Let $X = \prod_{k=1}^\infty \{0,1\}$ which can be viewed as the set of all sequences of binary digits. For $f,g \in X$, with $f \neq g$, define $m(f, g) = \min\{k : f(k) \neq g(k)\}$ and define $d : X \times X \to \mathbb{R}$ by
$$d(f, g) = \begin{cases}2^{-m(f,g)} & \text{if } f \neq g \\ 0 & \text{if }f = g.\end{cases}$$
The first three axioms have been given I imagine the first starting point is to prove that
$$m(a,c) \ge \min\{m(a,b), m(b,c)\}.$$
Followed by:
For $f \in X$, $n \in \mathbb{N}$, prove that $B(f, 2^{-n})$ consists of all $g \in X$ for which
$$f(1) = g(1), f(2) = g(2), \ldots, \text{ and }f(n) = g(n).$$
This I think you must use the previous fact that $d(f,g) = 2^{-m(f,g)}$.
Followed by:
Show that for all $f \in X$, $r > 0$, either $B'(f,r) = B(f,r)$ or $B'(f,r) = B(f,2r)$.

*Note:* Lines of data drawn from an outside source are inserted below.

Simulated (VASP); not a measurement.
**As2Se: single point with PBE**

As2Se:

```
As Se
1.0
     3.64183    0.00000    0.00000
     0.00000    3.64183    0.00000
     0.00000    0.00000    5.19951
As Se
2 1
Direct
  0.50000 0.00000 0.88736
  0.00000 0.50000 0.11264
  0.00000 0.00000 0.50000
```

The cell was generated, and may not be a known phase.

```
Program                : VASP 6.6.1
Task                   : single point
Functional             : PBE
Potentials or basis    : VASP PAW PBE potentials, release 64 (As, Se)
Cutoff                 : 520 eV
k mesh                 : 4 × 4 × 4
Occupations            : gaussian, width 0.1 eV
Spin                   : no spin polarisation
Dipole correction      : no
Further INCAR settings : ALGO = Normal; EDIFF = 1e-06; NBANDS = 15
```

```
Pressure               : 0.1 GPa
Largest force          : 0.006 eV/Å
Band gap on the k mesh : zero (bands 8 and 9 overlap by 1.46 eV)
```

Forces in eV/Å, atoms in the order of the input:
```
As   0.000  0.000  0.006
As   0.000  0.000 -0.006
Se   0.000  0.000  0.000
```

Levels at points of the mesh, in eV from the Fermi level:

This I believe must be a continuity using open sets problem.
Best Answer
Suppose $f \ne g \ne h \ne f.$ Let $a=m(f,g),\,b=m(g,h), \,c=m(f,h).$
Suppose $d(f,g)+d(g,h)<d(f,h).$
Then $ 2^{-a}+2^{-b}<2^{-c},$ which implies $(\,c<a \land c<b\,). $ But then $$ f(c)=g(c)\quad (\text { as }c<a=m(f,g)\,)$$ $$ \text {and } \quad g(c)=h(c)\quad (\text { as } c<b=m(g,h)\,)$$ so $f(c)=h(c),$ contrary to the def'n of $c=m(f,h).$ Contradiction.